“A healthy democracy needs a genuine opposition.”
When it became apparent that a massive victory was at hand, BBM issued a statement to the whole world that he should not be judged based on the history of his family. He should only be judged solely on what he will do as the president of this country.
It was a fair plea and indeed, everyone should perhaps take a back seat and wait to see what he will be doing the moment he is sworn into office. After all, there is some kind of tradition that a newly elected president is given a 100-day honeymoon period before everyone goes back to the salt mine.
Another thing that he said was when it comes to appointments to government positions, qualifications and competence will be the sole basis for appointment. Previous political affiliations whether an individual was against his family or close to the family will not come into play in the matter of selection. These are encouraging words coming from him. It means that everyone will be given a fair shake and that anyone who is qualified and competent can be chosen for important government positions.
For his first appointment, he selected his running mate and presumptive Vice President Sara Duterte Carpio to be the Secretary of Education which is the biggest government agency in the country.
The second was the choice of his campaign manager Benjamin Abalos for the important position of DILG Secretary. Two have also been asked to join the cabinet while the rest that we are hearing are pure speculations until officially announced by the transition team.
The landslide victory triggered the pouring of congratulatory messages from many countries. The United States and China wasted no time in sending their greetings and congratulations to BBM and the country for the successful conduct of the elections. The US President even made a personal call to BBM to offer his personal congratulations and offered to work together to strengthen common interests between the two countries.
These are all positive developments. Even the European Union sent greetings, not to mention Australia, Russia and Japan. The swiftness of the count seems to have satisfied international observers to the validity of the results and the realization of the geopolitical importance of this election.
What the entire business community is now waiting to the point of nervousness is for the new economic team to be named. I would think that the transition team is being extremely careful in this regard considering the implications if the wrong choices are made. This will probably be the last ones to be announced together with the security team and the executive secretary.
I suspect and so does everyone else that Vic Rodriguez will get the job. I have it from a good source that BBM together with his close advisers are meeting constantly in their desire to make the right decisions on the people they will appoint so that they can hit the ground running when they take over the reins of government.

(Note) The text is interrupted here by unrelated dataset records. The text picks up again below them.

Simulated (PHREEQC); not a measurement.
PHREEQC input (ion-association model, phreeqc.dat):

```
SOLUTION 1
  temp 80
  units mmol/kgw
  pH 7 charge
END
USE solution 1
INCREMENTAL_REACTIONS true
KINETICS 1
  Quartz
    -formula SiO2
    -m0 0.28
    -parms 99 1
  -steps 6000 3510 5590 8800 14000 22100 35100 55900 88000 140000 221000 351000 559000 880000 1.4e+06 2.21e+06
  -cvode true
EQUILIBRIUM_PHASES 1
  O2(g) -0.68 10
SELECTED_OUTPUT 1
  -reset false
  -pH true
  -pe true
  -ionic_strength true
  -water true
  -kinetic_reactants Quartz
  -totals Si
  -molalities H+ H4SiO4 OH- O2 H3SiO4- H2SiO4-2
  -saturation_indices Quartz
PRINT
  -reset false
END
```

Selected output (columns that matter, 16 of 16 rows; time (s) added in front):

It’s not only in the executive department that there are many activities going on but the legislative branch as well. The selection on who will be the Senate President and Speaker of the House are so crucial because of the legislative agenda of the incoming president. In the Senate, it is a choice between Senators Cynthia Villar and Miguel Zubiri while in the House, majority leader Martin Romualdez seems to be the lone contender and looking like it is already a done deal.
If it happens, he will be the second Romualdez to become Speaker of the House. The first was Daniel Romualdez who was also from Leyte and a relative.
The opposition in Congress appears to have been decimated in the election. If there are those who won, they are probably thinking whether it is better to join the so-called super majority. After all, the kind of party system that we have in this country is such that it is easy for politicians to transfer allegiance for the sake of their constituents as they would often say. I
n the Senate, it is only Senator Risa Hontiveros who was able to make it back among the opposition reelectionists. Their problem now is whether they will be able to form a credible and viable opposition in both chambers. If it happens that there will be no opposition in Congress to speak of, where will the opposition come from?
A healthy democracy needs a genuine opposition if we want our government to be labeled as a true democracy. Let us hope not from the streets because that can be counterproductive.
It is always better that the opposition should come from elected politicians so that discourse can be kept civil and not settle issues in the streets.